I spoke to Bertino about putting birds through a narrative prism, deconstructing femininity, how time moves when you are traumatized, and what being ambiguous and opaque to others means in America.
(Ed. note: Marie-Helene Bertino discussed magic and feminism with Elissa Washuta for Electric Literature’s virtual salon series—watch a replay here.)
J.R. Ramakrishnan: I tried to explain to a friend what your book is about and couldn’t quite do it because so much goes on!
Can we talk about the parakeet as a symbol? It appears as the grandmother of the bride and then throughout the book. I love the part when the bride says, “Every time I saw one as a child was a holiday.”

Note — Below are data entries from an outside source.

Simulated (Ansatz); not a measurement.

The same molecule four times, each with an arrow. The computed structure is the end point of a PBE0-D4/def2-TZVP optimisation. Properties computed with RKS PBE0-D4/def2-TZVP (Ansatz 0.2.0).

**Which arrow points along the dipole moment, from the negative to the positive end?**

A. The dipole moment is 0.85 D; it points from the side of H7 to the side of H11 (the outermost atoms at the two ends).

MHB: The bird in its literal form and as a metaphorical image goes through a lot of transformation and into a lot of different meanings. The most literal the bird is in the very first line with the grandmother. In that moment, the bird is meant to be exactly what it is: a transformative object meant to propel change in the bride’s life. It comes in the form of something that she loved, and something that brings her comfort and something that she would trust.
From then on, the bird refracts. I very deliberately did this—it was almost as if I put the bird through a crystal, and then wrote all the refractions that were reflected on to the wall. The bird then becomes an idea of immigrations, and of accidental immigrants. The bird becomes the title of a play, in which there are other birds, that is meant to signify a cherished childhood stuffed animal and memory. Where we find out how the bride has been injured, the parakeet is a distraction, a colorful distraction, from a very, very violent scene.
I challenged myself to use the metaphor in as many different ways as I could. The very last occurs in the very last three words that book has been hurtling towards the entire time—without even me really realizing it, to be honest. I wrote those words and realized, oh, it is about connection. This bird is meant to achieve for her this intimate connection has been unable to achieve for herself.
JRR: “Refraction” was exactly the word that came to me when I thought about what you do with time and how you move through it in the book. When the bride’s at the play, she thinks, “There is no memory in a play. A play is always present tense. I am newly injured in real time.” Could you talk about how you thought about time?
MHB: Time is very much meant to be a supportive infrastructure for the trauma in the book, so that it reflects what happens to your understanding of time when you have experienced an injury and trauma like the bride’s.
Anytime you make a mark on a page, I don’t care if you write the letter “A,” if you write a title, you write a paragraph, you are manipulating time, right? And what you choose to fill in on a page and what you choose to leave blank is a negative space. These are all units of time. I very much wanted to do to time, to use everything I could possibly think of, on a page with time, to help tell the story of time, of how sometimes it reverses, rewinds, moves faster and moves slower, the way it does when you’re in a catastrophic incident, and the way you do for every moment after that incident. The trauma forever changes you. Anytime you remember something, you re-experience it and time works in that same way on you again. It was a literal representation of how time begins to move independent of logic.
I was focusing on trauma, but I think it works the same way when you’re in love. Days can feel like years when you’re waiting for a loved one to return or when you’re waiting to see your child or when you’re waiting to give birth to your child. There is nothing emotional that doesn’t land on time somehow. I was very literally trying to represent that.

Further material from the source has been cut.